Then, as I understand it , at least in simplicial homology, two cycles in X are

homologous if their (point set) sum is a boundary for X , in the sense that if we

remove f(sn) from X, we get a disconnected space. I am thinking here of the

example of the torus, where a closed curve that is not longitudinal nor latitudinal ,

seen as a closed curve on the surface of the torus is a boundary , and any two

latitudinal or any two longitudianl curves are boundaries, since their point-set

sum ( i.e., the union of their images) is a boundary in the sense above ( i.e.,the re

moval will disconnect the space )

Can this geometric idea of cycles be extended to other homologies? .

Thanks.

11. Mar 23, 2009

### wofsy

There is no simple answer to your question but here are a few thoughts.
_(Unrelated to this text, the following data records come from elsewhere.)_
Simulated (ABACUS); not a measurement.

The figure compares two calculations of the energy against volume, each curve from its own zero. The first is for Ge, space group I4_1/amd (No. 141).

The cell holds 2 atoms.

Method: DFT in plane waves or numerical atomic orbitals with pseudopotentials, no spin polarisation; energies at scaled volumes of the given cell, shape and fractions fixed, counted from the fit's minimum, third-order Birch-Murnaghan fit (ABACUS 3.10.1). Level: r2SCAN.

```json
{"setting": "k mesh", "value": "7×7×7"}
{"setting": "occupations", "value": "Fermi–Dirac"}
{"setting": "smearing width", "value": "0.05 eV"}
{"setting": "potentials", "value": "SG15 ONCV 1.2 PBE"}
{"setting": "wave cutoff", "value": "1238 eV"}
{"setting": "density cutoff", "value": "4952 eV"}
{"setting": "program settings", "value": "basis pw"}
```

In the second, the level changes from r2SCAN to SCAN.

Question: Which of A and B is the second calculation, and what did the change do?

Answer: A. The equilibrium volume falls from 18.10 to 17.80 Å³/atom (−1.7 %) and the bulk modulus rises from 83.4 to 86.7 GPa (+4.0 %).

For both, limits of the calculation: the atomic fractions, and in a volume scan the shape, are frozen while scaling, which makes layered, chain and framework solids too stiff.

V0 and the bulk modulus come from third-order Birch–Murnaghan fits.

You can think of a one dimensional cycle as a finite collection of closed curves. Intuitively it is homologous to zero if it is the curves are the boundary of a two dimensional region.

For instance on the torus ,as you wrote, a curve that loops around or through the ring will not be a boundary of a 2 dimensional region but a small circle that does not loop around will be the boundary of a disk.

However general closed curves can be wild and not be the boundary of any region even if they are homologous to zero. For an extreme example think of a closed space filling curve on the sphere. It is homologous to zero. can you picture it as a boundary?

A good example is the annulus. All closed curves, no matter how wild, wind around the annulus a certain number of times. The number of windings is its homology class.

In complex analysis the number of windings can be measured by taking the line integral of a branch of the logarithm along the curve (assuming that it is piecewise differentiable). No matter what the curve, this integral will be an integer multiple of 2 pi and is the total angle that the curve traces around the center of the annulus. This integer is called the winding number of the curve. If I wind around twice then I integrate twice and get twice the winding number. If I wind backwards I get negative the integral and negative the winding number. Two curves are homologous if the integral of the log is the same. A curve is homologous to zero if the integral of the log is zero.

I believe that the idea of homology began with this example because people realized that line integrals of holomorphic functions depend only on the homology of the curve and not on the specific path that it traverses. A function that is holomorphic in some region of the plane (possibly with many holes in it) will have integrals that depend only on the number of times that the curve winds around the holes. This winding count is the homology class of the curve.

These ideas extend naturally to Riemann surfaces and the study of integrals of meromorphic functions on Riemann surfaces reveals that there are more complicated ways that curves can wind around than just winding around holes. But the same principle holds.

For the circle, curves are classified also by the number of times they wind around. A fundamental cycle is any curve that winds around once. This is really the same situation as the annulus.

The reason cycles are thought of as mappings is that the geometric image does not tell you the number of times that the curve winds around and thus does not tell you the homology class.

Last edited: Mar 24, 2009
12. Mar 24, 2009

### yyat

Suppose you have a closed oriented manifold M and a simplical structure on M. A cycle representing the fundamental class is obtained as the sum of all the the top-dimensional simplices, assuming they have the same orientation as the manifold (otherwise there are signs).

13. Mar 26, 2009

### WWGD

I don't mean to beat these questions to death, it is just that these answers really help me
tie down a lot of loose ideas I have (which may be natural to have in one's first year).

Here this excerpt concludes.